Limited liability companies are an increasingly popular choice among business owners. The LLC structure provides management flexibility, formation simplicity, tax benefits, asset protection and, sometimes, anonymity. While Florida LLCs offer these benefits, Wyoming's aggressive LLC laws take them a step further. If you do ultimately decide a Wyoming company is best, then we recommend working with Cloud Peak Law Group which has the website wyomingllcattorney.com.
While LLCs largely enjoy uniform benefits throughout every state, there are a few distinctions to be noted. Here, we’ll discuss some of the benefits of forming an LLC in Florida versus Wyoming to help you decide which state offers your business the best opportunity. We will also discuss whether forming an LLC in another state is a good fit for your industry.

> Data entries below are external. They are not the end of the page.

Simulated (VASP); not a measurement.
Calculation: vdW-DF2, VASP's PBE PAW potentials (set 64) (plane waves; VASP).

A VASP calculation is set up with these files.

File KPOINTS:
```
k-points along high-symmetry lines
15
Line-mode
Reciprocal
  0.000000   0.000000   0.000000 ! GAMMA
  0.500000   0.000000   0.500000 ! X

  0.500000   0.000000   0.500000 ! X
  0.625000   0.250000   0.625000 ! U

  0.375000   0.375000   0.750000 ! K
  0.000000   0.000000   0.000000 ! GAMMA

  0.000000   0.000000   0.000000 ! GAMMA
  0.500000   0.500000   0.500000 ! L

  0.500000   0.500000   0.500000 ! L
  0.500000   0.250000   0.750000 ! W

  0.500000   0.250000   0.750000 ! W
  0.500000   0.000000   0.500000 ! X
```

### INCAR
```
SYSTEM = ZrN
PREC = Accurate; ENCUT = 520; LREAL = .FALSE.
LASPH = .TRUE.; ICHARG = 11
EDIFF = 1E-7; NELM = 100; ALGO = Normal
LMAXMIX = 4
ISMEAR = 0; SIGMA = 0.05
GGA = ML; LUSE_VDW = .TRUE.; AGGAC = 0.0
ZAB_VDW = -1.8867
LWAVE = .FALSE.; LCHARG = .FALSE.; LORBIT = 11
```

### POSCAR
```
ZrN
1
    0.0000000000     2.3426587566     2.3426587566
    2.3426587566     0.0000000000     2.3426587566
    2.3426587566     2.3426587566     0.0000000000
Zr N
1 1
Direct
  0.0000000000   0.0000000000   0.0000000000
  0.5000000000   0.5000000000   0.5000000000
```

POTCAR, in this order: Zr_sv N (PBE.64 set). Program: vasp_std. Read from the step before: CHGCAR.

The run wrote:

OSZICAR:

Before deciding whether a Wyoming LLC is a good fit, you must first determine whether your business is eligible to operate using an out of state LLC. Location independent companies, such as holding companies, e-commerce companies and consultants have flexibility in where they domicile their company.
For these industries, a Wyoming company can be a good fit. However, if you have W2 employees, or a physical presence in Florida, then you require a Florida LLC as you're doing business here. Do note, this does not mean your Florida LLC cannot be owned by a Wyoming holding company.
This holding company setup can provide anonymity in Florida and additional asset protection. While Florida requires the members of an LLC be listed, another LLC can be used instead of your name.
If you list an anonymous Wyoming LLC as the member of your Florida company, then your name is kept off the public records and the Florida entity effectively becomes private as well. Having a second LLC also provides a double corporate veil, and Wyoming's LLC provides charging order protection. This means enhanced protection from both business and personal creditors.
Wyoming companies offer superior asset protection, lower fees and better privacy when compared to Florida companies. The state also allows Series LLCs and aggressive trust laws for those desiring additional asset protection and privacy.
The fee to file Articles of Organization is $100 versus $125 in FL. For the annual report, the fee is only $50 versus $138 here, and the late filing fee is $50 versus $400 here. In short, Wyoming doesn't penalize you with fees in the same way Florida does.
The additional benefit is that the annual fee in Wyoming is due on the first day of the month in which the company is formed. For example, if the company is formed in December, then its fee will be due next December. In Florida, however, all companies must file by May 1st, even if their company is only a few months old. Add in the significantly higher penalty fee for late filing and the costs add up over time.
Both states offer the corporate veil, i.e. the company is liable for debts rather than the owner. This means a business creditor cannot sue the members unless there has been fraud or gross negligence. So long as a member acts within the boundaries of the law and does not personally back any loans, the member’s personal liability will be limited to the amount they initially invested into the company.
Wyoming's statutes also provide additional asset protection for single-member LLCs, including enhanced charging order protection with is only available to multi-member LLCs here. What's not clear, though, is how a judge in Florida will rule. If you live here and your assets are here, then it's possible they set aside Wyoming law and apply Florida law instead.
Both Wyoming LLCs and Corporations are anonymous by default. Their secretary of state does not ask for the names of members, managers, officers, shareholders directors, etc. The simply want to know who the organizer of the company is. They additionally enjoy minimal disclosure and reporting obligations, no requirement on US citizenship for either formation or membership, and the ability to operate the LLC from any location outside of Wyoming, so long as good standing is maintained with the state.
If you choose to form in the state of Florida, your company will enjoy a number of advantages. A few of the most common include personal liability protection, tax advantages, and management simplicity. For a fuller discussion, please visit our page on Florida LLC benefits, this section will focus on the contrasts and cons of using a Wyoming LLC.
Operating an out of state LLC can provide difficulties. For example, if you ultimately need to register in your home state, then you will be paying fees in both locations. It's also unclear which jurisdictions laws will apply. This can mean needing to consult with an attorney to ensure the strategy you have is sound. As a more practical matter, it can be difficult to open a bank account for an out of state LLC. This is not to say it's impossible, just that not every banker has familiarity with the process. As a result you may need to visit a few banks before finding one that's easy to work with.
Unless otherwise stipulated, Florida LLCs enjoy pass-through taxation. This allows members to report the profits and losses of the company on their own tax return and thus avoid the double taxation that corporations are subject to. Any tax that pertains to the company’s profits will be paid at the individual level. Multi-member LLCs file their tax return like that of a partnership, while single member LLCs file their return like a Sole-Proprietorship. This is the same in both states, so there's no additional tax benefit to be had in either case.